Milt Larsen. 36 years of friendship and counting.

When I first arrived in Los Angeles it was 1974. I had exactly $50 to my name and a bunch more energy and drive than I have now! For various reasons my wife Susan and I spent our first night staying in one of her friends houses in Santa Monica. I was anxious to see my new homeland and while my wife went to sleep I took a long walk around Santa Monica. I just couldn’t wait to explore.

Much to my amazement one of the first things I saw was a building that looked like a beautifully recreated Old English Music Hall. The marquee proclaiming that my powers of observation were smack on and read, ‘The Mayfair Music Hall.’ I was very excited and the next morning told Susan that I had already found a place where I could work. I just knew it.

I visited the ‘Mayfair’ later that week and met its creator, a highly pleasant and friendly chap called Milt Larsen. He took the time to have a couple of drinks with me and I discovered that this was the same person who had created the ‘Magic Castle.’ well I certainly knew all about the Castle by reputation and definitely wanted to visit and to work there as soon as I could.

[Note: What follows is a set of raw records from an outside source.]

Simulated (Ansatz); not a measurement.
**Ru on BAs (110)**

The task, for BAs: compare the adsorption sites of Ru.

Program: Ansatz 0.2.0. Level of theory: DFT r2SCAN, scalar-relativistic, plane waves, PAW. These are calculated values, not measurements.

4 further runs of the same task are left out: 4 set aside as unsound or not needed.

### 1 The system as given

However, I got my first job at the ‘Mayfair,’ I was very excited, an actual wage! It wasn’t much, but coupled with a very short career selling men’s clothing in the Northridge Mall it allowed me to join the Castle! My work continued with various weeks at the ‘Mayfair’ and then branched out also into weeks at the Castle. It was the foundation of my career in America and the greatest training ground a young performer could wish for.

Over the next few years I met Milt often and he was always friendly, courteous and best of all encouraging. He always bought me a drink, I remember with a pang of horror the night I asked him what he was drinking and he replied, “Aquavit.” I said, “I’ll try one too.” They just don’t make hangovers like that anymore.

The more I got to know Milt, the more I discovered that he had truly created my two hubs of work. I mean actually created, with a hammer in one hand, a glass of wine in the other and most important of all a vision in his mind that could create something unique and tangible from abstract ideas. I developed an enormous respect for this slightly crazed creator, carpenter and T.V. writer and it is a respect that has only grown through the years.

Suddenly, there was talk of a new venture  ‘a society for the preservation of the variety arts,’ it was very vague initially but I paid fifty dollars to become a member of a club, that existed mostly in one man’s head and didn’t even have a clubhouse where members could meet. That didn’t worry me, and I was right not to worry, because that germ of an idea turned into a four-story building with a full sized theatre, a nightclub, a restaurant and the look and feel of an old fashioned and larger than life venue, it was just another of Milt’s ‘Castles in the air’ that arrived firmly on the ground. The ‘Variety Arts Center’ was born.

The ‘Magic Castle,’ however was always Milt’s masterpiece and a glorious tribute to the ideas of his father William Larsen Sr. It has employed more magicians and encouraged, nurtured and given them a perfect ‘Jewel Box’ to showcase what was a quickly declining form of entertainment. In fact, I think it is fair to say that in the ’70s the Magic Castle, along with Siegfried & Roy and Doug Henning gave magic a re-birth. The Art of Close-Up Magic would certainly never have developed as it has without the Castle.

One interesting thing was the way the Castle never quite remained physically the same, not only subtle changes but some very major expansions too, Milt couldn’t resist his instincts to improve what most people would have considered a fully completed masterpiece. The one constant was that magic always remained as the heart, soul and core of his creation.

Milt never seemed that concerned with the day to day running of the Castle, while obviously having an extremely shrewd business sense, he stepped back to let his brother Bill take care of the day to day affairs. Milt may have had the mind of a good businessman but his soul remained that of a highly creative artist. A pretty smart call!

Times change, not always for the better, and at a certain point the off hand casualness and eccentricities of the Castle were seen as some kind of weakness instead of one the keys to its continued success. Well, at a certain point the desire to create a slick and commercial vehicle out of what was always a work of love by both creators and performers suddenly arrived on the scene. It usually does.

Has recent change improved the Magic Castle for its membership, I suspect any long-term member (my membership number is in the mid 2000s, so I’m not a part of the true pioneers, but pretty close to the source!) would give you the same answer? Do I need to tell you what it would be? I won’t do so because any off my readers who know me understand I always run a mile from speaking my mind or being controversial. LOL.

Let me just say that Milt has earned my respect and admiration for 36 years now. He’s not an easy man to get to know but I feel we have become real friends over the years, friends in the quiet and understated way we both prefer. The Magic Castle without Milt is as inconceivable as Disneyland without Walt. I guess you could turn Disneyland into a Six Flags operation but what would be lost in the process would be incalculable.

I make these comments in a personal and non-political way; I’m not one to keep up with gossip or Internet forums so my timing is quite random. I just want to thank Milt for creating three unique venues and being a friend for 36 years and counting……………

~ by Nick Lewin on July 21, 2010.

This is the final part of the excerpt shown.